1.Perseverance: We all face challenges. The average American will change jobs 8-9 times in their career. The true measure of a person’s worth is defined by their ability to overcome adversity.
“There is no education like adversity.”
– Benjamin Disraeli
2. Natural curiosity: the pursuit of lifelong learning is a critical attribute when times change with the degree of rapidity we are experiencing in today’s turbulent world. You should always be looking to increase your skills by pursuing accreditations and certifications, learning a new software program or another language. Curiosity manifests itself in being a voracious reader, and in general having a natural curiosity towards the way things work, and how people operate (being a closet sociologist.)
3. Playing politics: understanding how to navigate the turbulent waters of today’s workplace is critical for long-term survival and success. We’ve all heard ad nauseum that very little of our success can be contributed to the actual work. It’s how we play the “game” that matters. Even if you hate doing that, it is important your learn how to do it well.
5. Having a moral compass: it is especially critical for small business owners to realize that their personal values and belief system are synonymous with their organization culture. Being able to match your personal values to an organization’s is the most critical factor in ensuring one’s job satisfaction. An entire emerging industry is growing around the ideal of promoting the social good. In the age of Enron, Bernie Madoff, Goldman Sachs, AIG, Lehman Brothers, and BP, what you represent is fast becoming more relevant than the products or services you offer.
6. Social extrovert: being liked goes a very long way towards building broad social and professional networks. Do people gravitate towards you or literally run from you?
7. Established personal brand: have you asked yourself: “what do I really stand for?” What is your unique selling proposition? What are the three or four key characteristics that most clearly define who you are and what you hope to accomplish?

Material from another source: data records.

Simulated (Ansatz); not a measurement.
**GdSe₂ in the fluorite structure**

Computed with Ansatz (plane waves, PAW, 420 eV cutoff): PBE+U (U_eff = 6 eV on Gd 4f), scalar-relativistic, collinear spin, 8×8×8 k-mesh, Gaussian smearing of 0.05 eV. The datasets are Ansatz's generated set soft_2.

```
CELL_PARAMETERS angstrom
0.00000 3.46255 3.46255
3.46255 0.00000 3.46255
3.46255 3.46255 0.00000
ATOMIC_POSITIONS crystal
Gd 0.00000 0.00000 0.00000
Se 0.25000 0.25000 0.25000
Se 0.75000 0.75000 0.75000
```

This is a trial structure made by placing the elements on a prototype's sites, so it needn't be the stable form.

8. Lean into discomfort: There are things we are mortified of doing, like public speaking for example. Being able overcome our fears is an absolute must, in order to ensure success in today’s global contract workplace. Research indicates that as many as 25% of all American workers are now classified as independent / contract / consulting. With jobs becoming more difficult to find/keep, people will be forced into opportunities that require them to go at it alone.
“Inaction breeds doubt and fear. Action breeds confidence and courage. If you want to conquer fear, do not sit home and think about it. Go out and get busy.”